TinyBERT for URL Phishing Detection

This model is fine-tuned from huawei-noah/TinyBERT_General_4L_312D to detect phishing URLs.

Model description

The model is a fine-tuned version of TinyBERT, specifically trained to classify URLs as either legitimate or phishing.

Intended uses & limitations

This model is intended to be used for detecting phishing URLs. It takes a URL as input and outputs a prediction of whether the URL is legitimate or phishing.

Training data

The model was trained on a combination of:

Legitimate URLs from the Majestic Million dataset
Phishing URLs from phishing-links-ACTIVE.txt and phishing-links-INACTIVE.txt

Training procedure

The model was fine-tuned using the Hugging Face Transformers library with the following parameters:

Learning rate: 5e-5
Batch size: 16
Number of epochs: 3
Weight decay: 0.01

Evaluation results

The model was evaluated on a test set consisting of both legitimate and phishing URLs.

Usage

from transformers import AutoTokenizer, AutoModelForSequenceClassification
import torch

# Load model and tokenizer
tokenizer = AutoTokenizer.from_pretrained("songhieng/TinyBERT-URL-Detection-1.0")
model = AutoModelForSequenceClassification.from_pretrained("songhieng/TinyBERT-URL-Detection-1.0")

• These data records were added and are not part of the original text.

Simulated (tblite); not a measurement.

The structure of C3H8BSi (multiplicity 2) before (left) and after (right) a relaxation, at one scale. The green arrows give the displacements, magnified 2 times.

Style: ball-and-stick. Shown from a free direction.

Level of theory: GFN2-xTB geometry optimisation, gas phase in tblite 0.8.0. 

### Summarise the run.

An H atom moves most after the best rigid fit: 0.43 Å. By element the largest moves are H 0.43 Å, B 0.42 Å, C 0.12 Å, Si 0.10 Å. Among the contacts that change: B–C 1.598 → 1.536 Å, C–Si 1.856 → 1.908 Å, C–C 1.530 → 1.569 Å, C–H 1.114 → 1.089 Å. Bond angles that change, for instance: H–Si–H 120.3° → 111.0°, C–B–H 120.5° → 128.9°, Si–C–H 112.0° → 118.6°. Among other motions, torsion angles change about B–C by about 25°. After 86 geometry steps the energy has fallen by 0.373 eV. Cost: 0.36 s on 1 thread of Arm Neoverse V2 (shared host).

# Prepare URL for classification
url = "https://example.com"
inputs = tokenizer(url, return_tensors="pt", truncation=True, padding=True, max_length=128)

# Make prediction
with torch.no_grad():
    outputs = model(**inputs)
    predictions = torch.softmax(outputs.logits, dim=1)
    label = torch.argmax(predictions, dim=1).item()

# Output result
result = "phishing" if label == 1 else "legitimate"
confidence = predictions[0][label].item()
print(f"URL: {url}")
print(f"Prediction: {result}")
print(f"Confidence: {confidence:.4f}")